The Pentax K-30: A Rugged, Full-Featured Yet Compact D-SLR
The K-30 has a 16-megapixel APS-C-sized CMOS image sensor (23.7x15.7mm) along with a 77-segment multi-pattern metering system that produced accurate exposures under various shooting conditions for me. The sensor has a “shake your booty” dust removal system to shake minute debris from the sensor’s surface and I didn’t find a single speck on any image during testing. Bucking the trend, the K-30’s 3” LCD screen neither swivels nor flips. Also atypical in this class is the camera’s ability to accept interchangeable focusing screens, with optional AF Divided Matte and Scale Matte types available for around $40 each.
The K-30 has a sensitivity range from ISO 100 to 12,800, with an “expanded” ISO 25,600 available via custom function. Its SAFOX IXi+ AF sensor module incorporates a diffraction lens to minimize chromatic aberration and match the characteristics of whatever Pentax individual lens is mounted. Of the 11 focus points, nine are cross-type sensors and under low light a “spotbeam” helps the AF system. Focusing was blindingly fast, even more so than the company’s own K-7, especially in Live View mode where the K-7 was somewhat leisurely while the K-30 snaps sharply into focus. The K-30’s high-speed burst mode produces a maximum speed of six JPEG images per second and has a high-speed shutter with a top speed of 1/6000 sec.
The K-30’s built-in image stabilization reduces blur from camera movement by approximately four shutter steps. The system works with Pentax K-, KA-, KAF-, KAF2-, and KAF3-mount lenses; screwmount lenses (with an adapter); and 645- and 67-system lenses (with an adapter), although some functions may not be available with certain lenses. My experience with this and other Pentax cameras using this system is that even under demanding lighting conditions it produces sharp, blur-free images.

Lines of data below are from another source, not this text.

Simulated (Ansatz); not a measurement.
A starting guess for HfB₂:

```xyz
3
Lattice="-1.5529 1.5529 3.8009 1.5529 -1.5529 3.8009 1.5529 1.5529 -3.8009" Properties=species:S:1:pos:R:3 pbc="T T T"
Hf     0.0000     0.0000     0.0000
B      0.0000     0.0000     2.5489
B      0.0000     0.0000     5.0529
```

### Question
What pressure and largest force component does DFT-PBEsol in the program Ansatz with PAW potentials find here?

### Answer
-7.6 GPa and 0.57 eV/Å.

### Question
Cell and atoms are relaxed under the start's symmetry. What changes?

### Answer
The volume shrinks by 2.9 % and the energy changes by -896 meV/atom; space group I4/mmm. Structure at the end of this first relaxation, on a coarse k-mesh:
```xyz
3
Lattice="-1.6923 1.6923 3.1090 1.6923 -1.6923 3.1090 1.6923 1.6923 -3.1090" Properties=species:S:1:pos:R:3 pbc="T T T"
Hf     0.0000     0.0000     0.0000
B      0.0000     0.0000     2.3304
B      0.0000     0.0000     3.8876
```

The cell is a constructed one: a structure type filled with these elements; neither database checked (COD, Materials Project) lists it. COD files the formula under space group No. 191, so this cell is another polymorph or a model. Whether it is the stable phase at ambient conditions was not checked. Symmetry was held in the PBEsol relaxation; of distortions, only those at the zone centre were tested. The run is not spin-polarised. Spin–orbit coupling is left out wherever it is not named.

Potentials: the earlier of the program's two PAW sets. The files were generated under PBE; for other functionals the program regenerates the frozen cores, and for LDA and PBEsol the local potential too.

The K-30 offers several other features, including Automatic Horizon Correction, a composition adjustment function that permits small horizontal/vertical/axial alignment adjustments, and an AstroTracer mode that, when used in combination with the optional ($199.95) O-GPS1 GPS Unit, eliminates light trails in astronomical photography.
Snapshooters should appreciate the K-30’s Auto Picture mode, which analyzes a scene and selects the most appropriate shooting mode from Portrait, Landscape, Macro, or one of the others. The camera also offers 19 creative Scene modes, including Night Scene Portrait, Pet, Backlight Silhouette as well as a Custom Image function, which lets the user add the final touch by choosing from 11 settings, including Bleach Bypass and Cross Process. The K-30 offers a choice of 19 creative digital filters, like the Extract Color that I so loved when shooting with the K-01. Photographers typically either love or hate these kinds of features, but I had lots of fun using them on the K-30.
In addition to a lithium-ion battery that’s capable of capturing 480 images from a single charge, four AA-size batteries can be used to power the K-30 with the optional ($29.95) D-BH109 AA Battery Holder. If you buy this camera be sure to order one as an inexpensive backup for those inopportune times when the lithium-ion battery runs dry. It happens, although my experience as a rabid chimper with the lithium-ion battery is that 480 exposures are conservative and I was able to get many, many more than that from a single charge.
The 18-55mm f/3.5-5.6 zoom lens was provided so I would have a “weatherproof” lens to go with the K-30’s weatherproof body but when I wanted to take it to a water park, a Pentax representative suggested it was OK but told me “not to take it down the flume ride.” Instead, I finally proved what some of my neighbors long suspected: that “I don’t have enough sense to come in from the rain” by shooting during an occasional rain (not thunder) shower. The K-30 took a lickin’ and kept on tickin’. While the K-30 has the persona of an entry-level digital SLR it is clearly much more than that which is why it has a suggested retail price of $849.95 for the body only or $899.95 for the kit, including the 18-55mm f/3.5-5.6 zoom lens.
All That and Video, Too
The Pentax K-30 features HD video recording and can capture clips at 1080p resolution (1920x1080 pixels). The H.264 compression format offers a choice of frame rates (30, 25, or 24 frames per second) at 1080p or up to 60 fps at 720p. Flexible options let you select aperture or shutter exposure control, while Pentax Shake Reduction stabilizes captured video.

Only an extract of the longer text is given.